Tuesday, August 21, 2012

Two leaky designs related to URL length limit

I discuss two cases of leaky design in this post. This first is Google Calendar, and the second is eBay POST caching.

Google Calendar

If you are using Google Calendar, you might have seen the broken droid with 414 code like this.

The reason for 414 is that the request URI is so long that the server refuses to handle. The maximum length of URL allowed by a server depends on its implementation. No matter it is 255 bytes or 2k characters or even 4k characters, it will reach the limit when URL is used to encoding a complicate request query parameters.

In the case of Google Calendar, when a user clicks the link to add events in GMail. An HTTP GET request is sent to Calender server with the details of the events encoded in the URL. For normal event often represented in iCalendar format, the URL can provide enough room for the data. Some event message might attach other extra text inside, when GMail tries to encode those into the request URI to Calendar, 414 might happen.

A possible solution can be a modified version of GMail that ensure a proper length of the URL with important information encoded inside. However, that is not a right solution. It is because the interface design between GMail and Google Calendar is not RESTful or simply does not follow the HTTP specification. HTTP GET is for retrieving the representation of a resource not for creating a new resource. A side effect of such a design is a duplicate even will be created every time a user clicks the same link and issues the same HTTP GET request.

A straightforward fix is to use POST to create a new event, and the details in the original email can then be easily included in the message body. 414 will never happen. In order to prevent creation of duplicated event, the server might need to verify if it is the same event that already existed on the same time slot.
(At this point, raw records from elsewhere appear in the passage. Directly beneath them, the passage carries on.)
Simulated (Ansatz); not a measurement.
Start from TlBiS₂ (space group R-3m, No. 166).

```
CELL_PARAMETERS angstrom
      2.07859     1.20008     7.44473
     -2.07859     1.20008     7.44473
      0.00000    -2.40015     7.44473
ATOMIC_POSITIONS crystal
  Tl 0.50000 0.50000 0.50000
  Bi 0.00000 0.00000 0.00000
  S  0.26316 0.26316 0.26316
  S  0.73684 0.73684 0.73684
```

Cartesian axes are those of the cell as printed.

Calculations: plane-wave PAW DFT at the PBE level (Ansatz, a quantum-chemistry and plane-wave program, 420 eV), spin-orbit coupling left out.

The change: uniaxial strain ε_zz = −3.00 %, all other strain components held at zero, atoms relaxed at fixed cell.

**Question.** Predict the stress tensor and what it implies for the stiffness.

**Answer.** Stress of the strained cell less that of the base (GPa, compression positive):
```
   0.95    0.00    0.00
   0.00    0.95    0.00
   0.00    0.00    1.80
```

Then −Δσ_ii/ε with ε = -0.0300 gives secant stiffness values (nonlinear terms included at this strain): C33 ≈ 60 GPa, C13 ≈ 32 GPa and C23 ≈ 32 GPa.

If, in some cases, the designer really want to create a new resource by a GET request, the request URI should be able to identify the resource to be created. That is, instead return a 404, the server creates a new resource based on the request URI, and then returns the representation of that resource. For a server serves many concurrent clients that might request that URL at the same time, special care needs to be taken to prevent creation of duplication resource on the server and also holds the following requests until the resource representation is available. I developed such a service by using a Servlet Filter to do these tasks with Jetty continuation.

eBay POST caching

In this post, eBay engineer described their careful design of caching POST messages for eBay search. Two major motivation of this design is 1) to leverage the performance and scalability benefits of HTTP caching, and 2) to avoid the length limitation of HTTP request URI. I think the design is leaky because it might introduce extra special header to the message and very naturally not all the intermediaries can understand those headers and help the caching. The forward and reverse proxies in the diagram might only be the customized deployment of eBay.

As Akara Sucharitakul pointed out in his comment, a 303 can be used for the initial POST request,and then caching will work with the following GET. However, this does not reduce the round-trip time. My thought is to generate the MD5 key on the client via JavaScript, and then GET the resource identified by the key. If the user is lucky to be the first to issue such a request, a 404 will be returned, and then the client will do the real POST to create that resource on the server.